Let $G$ be a group. Is there a bijection from the collection of all normal subgroups of $G$, $\{ N: N \trianglelefteq G \}$, to the collection of all quotient groups of $G$ by normal subgroups, $\{ G/N: N \trianglelefteq G \}$?
My attempt: I tried to consider the obvious map $f$ that sends $N$ to $G/N$. Then $f$ is clearly surjective. However, I don't know whether it is injective. If $f(N_1) = G/N_1 = G/N_2 = f(N_2)$, we want to show that $N_1 = N_2$. I tried to show the contrapositive, i.e. let's suppose that $N_1 \neq N_2$. WLOG suppose that there is $g_1 \in N_1$ but $g_1 \notin N_2$. Since $G/N_1 = G/N_2$, we know that $N_1g_1 = N_2g_2$ for some $g_2$. This is where I am stuck. I don't know if that tells me anything.
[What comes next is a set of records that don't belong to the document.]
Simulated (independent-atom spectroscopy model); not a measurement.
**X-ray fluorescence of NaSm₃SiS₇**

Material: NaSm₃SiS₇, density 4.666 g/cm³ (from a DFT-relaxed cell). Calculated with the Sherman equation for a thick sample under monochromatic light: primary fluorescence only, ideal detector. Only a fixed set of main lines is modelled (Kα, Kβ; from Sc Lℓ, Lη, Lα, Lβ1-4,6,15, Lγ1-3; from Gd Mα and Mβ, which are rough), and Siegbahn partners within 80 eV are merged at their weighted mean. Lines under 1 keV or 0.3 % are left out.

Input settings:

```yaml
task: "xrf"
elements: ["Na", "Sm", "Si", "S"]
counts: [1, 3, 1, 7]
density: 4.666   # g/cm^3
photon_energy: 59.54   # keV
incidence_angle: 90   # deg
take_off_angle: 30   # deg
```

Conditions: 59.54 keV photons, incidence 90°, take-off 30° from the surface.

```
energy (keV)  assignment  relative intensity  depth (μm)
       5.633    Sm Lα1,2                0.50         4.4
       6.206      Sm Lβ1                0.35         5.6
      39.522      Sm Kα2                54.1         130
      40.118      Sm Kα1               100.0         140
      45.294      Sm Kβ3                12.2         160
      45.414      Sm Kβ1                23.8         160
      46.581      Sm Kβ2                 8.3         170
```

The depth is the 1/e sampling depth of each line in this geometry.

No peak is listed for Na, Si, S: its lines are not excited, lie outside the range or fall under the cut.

The elements of $G/N_1$ are the cosets of $N_1$. Exactly one of those, namely $N_1$ itself, contains the identity element $e$ of $G$. Similarly, exactly one element of $G/N_2$, namely $N_2$ itself, contains $e$. Therefore if $G/N_1 = G/N_2$, then we would be forced to have $N_1=N_2$.